The flag QUERY_OBJECT_TYPE
can
be used to determine if an object is physically contiguous and to
get other properties of the underlying object.
The flag UPL_PRECIOUS
means
that there should be only one copy of the data. This prevents having
a copy both in memory and in the backing store. However, this breaks
the adjacency of adjacent pages in the backing store, and is thus
generally not used to avoid a performance hit.
The flag SET_INTERNAL
is
used by the BSD subsystem to cause all information about a UPL to
be contained in a single memory object so that it can be passed
around more easily. It can only be used if your code is running
in the kernel’s address space.
Since this handle can be used for multiple small transactions
(for example, when mapping a file into memory block-by-block), the
UPL API includes functions for committing and aborting changes to
only a portion of the UPL. These functions are upl_commit_range
and upl_abort_range
,
respectively.
To aid in the use of UPLs for handling multi-part transactions,
the upl_commit_range
and upl_abort_range
calls
have a flag that causes the UPL to be freed when there are no unmodified
pages in the UPL. If you use this flag, you must be very careful
not to use the UPL after all ranges have been committed or aborted.
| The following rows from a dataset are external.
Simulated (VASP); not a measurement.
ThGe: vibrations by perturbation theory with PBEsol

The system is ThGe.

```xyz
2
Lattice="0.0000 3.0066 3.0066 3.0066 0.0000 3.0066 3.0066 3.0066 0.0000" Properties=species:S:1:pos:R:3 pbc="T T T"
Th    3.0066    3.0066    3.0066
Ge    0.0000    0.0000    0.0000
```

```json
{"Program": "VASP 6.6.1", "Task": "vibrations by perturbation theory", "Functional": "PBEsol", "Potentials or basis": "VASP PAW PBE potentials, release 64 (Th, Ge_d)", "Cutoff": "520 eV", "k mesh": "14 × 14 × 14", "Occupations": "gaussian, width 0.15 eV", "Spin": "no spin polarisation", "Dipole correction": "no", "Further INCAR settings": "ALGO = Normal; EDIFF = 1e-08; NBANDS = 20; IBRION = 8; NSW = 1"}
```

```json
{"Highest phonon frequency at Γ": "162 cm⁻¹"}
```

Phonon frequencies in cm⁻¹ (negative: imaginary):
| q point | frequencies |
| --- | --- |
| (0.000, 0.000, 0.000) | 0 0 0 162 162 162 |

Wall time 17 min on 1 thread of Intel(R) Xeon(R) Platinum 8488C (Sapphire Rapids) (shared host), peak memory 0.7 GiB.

Finally, the function vm_map_get_upl
is
frequently used in file systems. It gets the underlying VM object
associated with a given range within an address space. Since this returns
only the first object in that range, it is your responsibility to
determine whether the entire range is covered by the resulting UPL
and, if not, to make additional calls to get UPLs for other objects.
Note that while the vm_map_get_upl
call
is against an address space range, most UPL calls
are against a vm_object
.
Using Mach Memory Maps
From the context of the kernel (not from a KEXT), there are two maps that you will probably need to deal with. The first is the kernel map. Since your code is executing in the kernel’s address space, no additional effort is needed to use memory referenced in the kernel map. However, you may need to add additional mappings into the kernel map and remove them when they are no longer needed.
The second map of interest is the memory map for a given task.
This is of most interest for code that accepts input from user programs,
for example a sysctl
or
a Mach RPC handler. In nearly all cases, convenient wrappers provide
the needed functionality, however.
Most of these functions are based around the vm_offset_t
type, which is a pointer-sized integer. In effect, you can think of them as pointers, with the caveat that they are not necessarily pointers to data in the kernel’s address space, depending on usage.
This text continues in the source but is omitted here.